The 11-14 February 2014 Snow Event over Western North Carolina provides an excellent case study for evaluating the forecasting skill of globally-initialized Weather Research and Forecasting (Global-WRF) simulations. Direct observations showed that the Snow Event produced complex patterns of rain, ice, and snow over the Charlotte area, and complex vertical temperature profiles. Global-WRF simulations of the Snow Event are evaluated against these observations. This study evaluates the forecasting effectiveness from 7 days prior to the event to 12 hours prior to the event.

Each Global-WRF simulation is initialized at 00 UTC and 12 UTC each day from 4-10 February, with each simulation running until 14 February 2014 at 00 UTC. The spatial resolution of the coarse domain is 111 km by 111 km. Three nested domains are also configured to capture the mesoscale features of the event. The first nested domain is located over the continental United States with a spatial resolution of 33 km by 33 km. The second domain is nested over the Southeast US (VA/NC/SC/GA) with a spatial resolution of 12 km by 12 km. The third domain is nested over North Carolina with a spatial resolution of 4 km by 4 km.

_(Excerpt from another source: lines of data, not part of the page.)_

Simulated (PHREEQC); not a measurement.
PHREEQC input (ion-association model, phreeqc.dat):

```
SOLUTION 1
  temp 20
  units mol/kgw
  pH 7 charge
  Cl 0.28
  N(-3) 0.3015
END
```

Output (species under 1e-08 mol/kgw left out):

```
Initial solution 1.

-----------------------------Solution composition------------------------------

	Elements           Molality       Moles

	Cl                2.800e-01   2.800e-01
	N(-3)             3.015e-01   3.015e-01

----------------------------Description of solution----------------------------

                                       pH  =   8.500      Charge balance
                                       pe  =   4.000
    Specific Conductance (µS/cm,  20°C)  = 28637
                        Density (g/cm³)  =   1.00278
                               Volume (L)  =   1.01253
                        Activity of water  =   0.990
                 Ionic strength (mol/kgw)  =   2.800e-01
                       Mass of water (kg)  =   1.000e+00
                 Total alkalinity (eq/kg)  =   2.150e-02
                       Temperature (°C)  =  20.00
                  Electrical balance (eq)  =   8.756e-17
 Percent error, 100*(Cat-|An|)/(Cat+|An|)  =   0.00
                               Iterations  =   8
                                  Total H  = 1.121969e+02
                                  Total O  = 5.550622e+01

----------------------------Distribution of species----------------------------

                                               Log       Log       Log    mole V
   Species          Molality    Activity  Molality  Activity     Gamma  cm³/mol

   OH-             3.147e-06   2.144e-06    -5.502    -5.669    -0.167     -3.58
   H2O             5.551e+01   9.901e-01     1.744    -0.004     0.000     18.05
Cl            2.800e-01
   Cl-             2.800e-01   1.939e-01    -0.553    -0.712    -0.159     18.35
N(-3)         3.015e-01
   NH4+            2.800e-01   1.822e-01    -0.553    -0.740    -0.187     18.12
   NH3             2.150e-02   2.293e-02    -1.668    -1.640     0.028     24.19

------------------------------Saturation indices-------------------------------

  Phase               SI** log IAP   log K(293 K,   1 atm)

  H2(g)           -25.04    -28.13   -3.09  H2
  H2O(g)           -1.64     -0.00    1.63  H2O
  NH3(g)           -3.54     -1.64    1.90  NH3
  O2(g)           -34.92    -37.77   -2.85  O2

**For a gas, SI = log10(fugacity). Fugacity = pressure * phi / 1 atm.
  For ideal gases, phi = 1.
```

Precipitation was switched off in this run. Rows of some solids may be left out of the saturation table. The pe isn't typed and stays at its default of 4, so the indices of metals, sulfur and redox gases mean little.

Evaluation of the model's forecasting skill will primarily compare precipitation observations to simulations over the course of the Snow Event. Preliminary results show liquid precipitation values within 200% of the observed values (1.2 inches in the 11-Feb 00 UTC simulation, 2.9 inches observed), and a surface pressure field indicative of the event over 180 hours prior. The vertical temperature profiles also consistently indicate a cold air damming event within 48 hours of the actual occurrence. At this range of accuracy, the Global-WRF could become an effective forecast tool for similar complex winter events. Additional research will include testing WRF forecasting skill for the Snow Event against the choice of physics schemes, and evaluating the robustness of the forecast as a function of lead time.